Fellows Class of 2024

The Episcopal Church Foundation (ECF) is excited to announce the three individuals named to the 2024 Fellows class – Ian Lasch, Beckett Leclaire, and Diana Moreland.

Ian Lasch is an autistic Episcopal priest who serves as rector of St. Francis of the Islands Episcopal Church in Savannah, Georgia. He is also a PhD student at the University of Aberdeen’s Centre for Autism and Theology. His dissertation seeks to challenge our conceptions of what it means to bear the imago Dei, the image of God, and how we might see the imago in autistic people and autistic experiences, not only to value and appreciate them more fully but to come to a fuller understanding of God. Ian takes great joy in living out the priestly vocation to serve as “pastor, priest, and teacher.” He is married to Loren (also an Episcopal priest serving as the Canon to the Ordinary for the Diocese of Georgia), and together, they have two young neurodivergent sons.

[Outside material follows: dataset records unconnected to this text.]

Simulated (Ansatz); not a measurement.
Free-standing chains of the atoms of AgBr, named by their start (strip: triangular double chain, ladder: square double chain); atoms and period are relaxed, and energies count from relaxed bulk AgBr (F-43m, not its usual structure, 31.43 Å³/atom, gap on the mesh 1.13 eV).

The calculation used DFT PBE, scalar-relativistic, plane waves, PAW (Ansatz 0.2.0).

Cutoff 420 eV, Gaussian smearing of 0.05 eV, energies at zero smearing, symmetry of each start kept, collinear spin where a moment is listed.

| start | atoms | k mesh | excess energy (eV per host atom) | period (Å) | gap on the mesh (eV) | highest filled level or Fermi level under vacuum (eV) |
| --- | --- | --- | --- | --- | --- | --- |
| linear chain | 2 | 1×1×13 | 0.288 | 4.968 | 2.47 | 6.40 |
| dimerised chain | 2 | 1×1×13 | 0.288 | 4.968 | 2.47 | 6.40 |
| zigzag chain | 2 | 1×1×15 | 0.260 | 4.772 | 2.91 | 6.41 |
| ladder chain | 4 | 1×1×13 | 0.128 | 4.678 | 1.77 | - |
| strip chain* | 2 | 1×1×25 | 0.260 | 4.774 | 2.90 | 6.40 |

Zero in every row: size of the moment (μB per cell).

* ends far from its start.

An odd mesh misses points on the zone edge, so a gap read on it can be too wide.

The Reverend Beckett Leclaire is a vocational deacon in the soon-to-be Episcopal Diocese of the Great Lakes, where he serves as the Ministry Developer for the AuSable Inclusion Center, a New Episcopal Community serving folks marginalized based on their gender, sexuality, and/or socioeconomic status in rural northern Michigan. He also serves as the coordinator for Holy Hikes Great Lakes, an eco-spirituality-focused hiking ministry. Recently, he concluded his service as a regional youth missioner for the Dioceses of Eastern and Western Michigan and as a member of the bi-diocesan Building Bridges Steering Committee, which shepherded collective discernment leading to the Dioceses of Eastern and Western Michigan voting in March 2024 to create one, new diocese.

Like many LGBTQ+ youth in rural areas, Deacon Beck encountered almost exclusively anti-LGBTQ+ and xenophobic sentiment in his local faith communities as a young person, leading him to explore other religious perspectives outside the church. In 2007, he experienced a profound moment of conversion guided by the Holy Spirit when he felt compelled to enter an Episcopal church and heard a lay preacher express an LGBTQ+ inclusive vision of the Kingdom of God and a distillation of the social gospel. Sixteen years later, he was ordained a deacon to take that very same message outside the walls of the church.

As an ECF Fellow, Deacon Beck dreams of encouraging rural faith communities to see themselves as the vital centers of evangelism and outreach they are, particularly to those who suffer from isolation and marginalization. Through his work at the AuSable Inclusion Center, he will develop tools and resources that can be implemented in other communities. For more information about the AuSable Inclusion Center, visit www.ausableinclusioncenter.org

Diana Moreland is the Director of Christian Formation at Emmanuel Episcopal Church in Virginia Beach. She became an Episcopalian at 11 and has had numerous jobs in the Episcopal church. Along with her connection with the Episcopal church, she has been associated with many rural congregations across North America. Her experience with these congregations and her time on the Standing Commission on Small Congregations for the Episcopal Church led to her passion for rural congregational vitality. In the midst of the Christian call to bring the Good News to the ends of the earth and our call as Christians to fight against injustice and to lift up the marginalized, Diana has seen a need for the Church to reach out to these rural congregations that have been forgotten as an essential step in the Churches work. She has also seen the need inside the Episcopal church for an alternative way of measuring health that does not leave vital congregations behind. Diana hopes her work as a PhD student and beyond will help address these critical problems.